# Convexity of Sum of $k$-smallest Eigenvalue

If I have a real positive definite matrix $$A\in\mathbb{R}^{n\times n}$$, and denote its eigenvalues as $$\lambda_1\leq \lambda_2 \leq ... \leq \lambda_n$$.

Define the function as $$f(A)=\sum_{i=1}^{k} \lambda_i$$ for a constant $$k. What do we know about the convexity of $$f(A)$$? Is it convex or concave?

Given $$A \in {\bf S}^n$$ (a positive definite matrix) with eigenvalues $$\lambda_1 \leq \lambda_2 \leq \ldots \leq \lambda_n$$, then:

1. $$\displaystyle f_k(A)=\sum_{i=1}^{k} \lambda_i$$ is concave. Why?

$$f_k(A) = \inf \left\{ {\bf tr}(V^T A V) | V \in {\bf R}^{n \times k}, V^T V = I \right\}$$

This follows from the Poincare separation theorem (see e.g. Horn and Johnson's Matrix analysis, 2nd ed., corollaries 4.3.37 and 4.3.39). $$f_k$$ is the pointwise infimum of a family of linear functions $${\bf tr}(V^T A V)$$, hence it is concave (Boyd and Vandenberghe, section 3.2.3).

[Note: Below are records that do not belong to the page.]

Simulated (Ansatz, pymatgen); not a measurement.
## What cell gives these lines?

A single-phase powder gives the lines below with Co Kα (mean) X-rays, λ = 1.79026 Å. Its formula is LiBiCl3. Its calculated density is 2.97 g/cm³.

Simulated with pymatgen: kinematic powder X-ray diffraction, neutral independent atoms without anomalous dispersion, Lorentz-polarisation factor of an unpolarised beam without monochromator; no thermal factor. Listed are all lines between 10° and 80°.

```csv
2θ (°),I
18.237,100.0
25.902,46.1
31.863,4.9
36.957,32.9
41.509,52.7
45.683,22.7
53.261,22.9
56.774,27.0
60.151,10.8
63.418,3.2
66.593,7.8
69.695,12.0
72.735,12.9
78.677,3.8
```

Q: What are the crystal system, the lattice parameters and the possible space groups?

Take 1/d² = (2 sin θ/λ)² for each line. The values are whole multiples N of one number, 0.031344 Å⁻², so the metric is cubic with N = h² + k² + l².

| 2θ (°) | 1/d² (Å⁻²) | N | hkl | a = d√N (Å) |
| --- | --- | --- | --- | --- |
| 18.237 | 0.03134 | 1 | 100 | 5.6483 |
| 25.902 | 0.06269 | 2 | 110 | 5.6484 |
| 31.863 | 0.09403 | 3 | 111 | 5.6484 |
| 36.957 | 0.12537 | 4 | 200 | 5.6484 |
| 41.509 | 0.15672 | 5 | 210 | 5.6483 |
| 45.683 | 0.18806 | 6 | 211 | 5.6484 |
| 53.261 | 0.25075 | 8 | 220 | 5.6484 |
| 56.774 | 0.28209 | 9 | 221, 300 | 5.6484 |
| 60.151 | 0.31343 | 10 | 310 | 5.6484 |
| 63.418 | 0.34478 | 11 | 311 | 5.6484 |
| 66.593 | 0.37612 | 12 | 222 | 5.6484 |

2. $$\displaystyle g_k(A)=\sum_{i=n-k+1}^{n} \lambda_i$$ is convex. Again, we can show that

$$g_k(A)=\sum_{i=n-k+1}^{n} \lambda_i(A) = \sup \left\{ {\bf tr}(V^T A V) | V \in {\bf R}^{n \times k}, V^T V = I \right\}$$

$$g_k$$ is the pointwise supremum of a family of linear functions $${\bf tr}(V^T A V)$$, hence it is convex (Boyd and Vandenberghe, section 3.2.3).

cvxpy treats that function as being concave (link).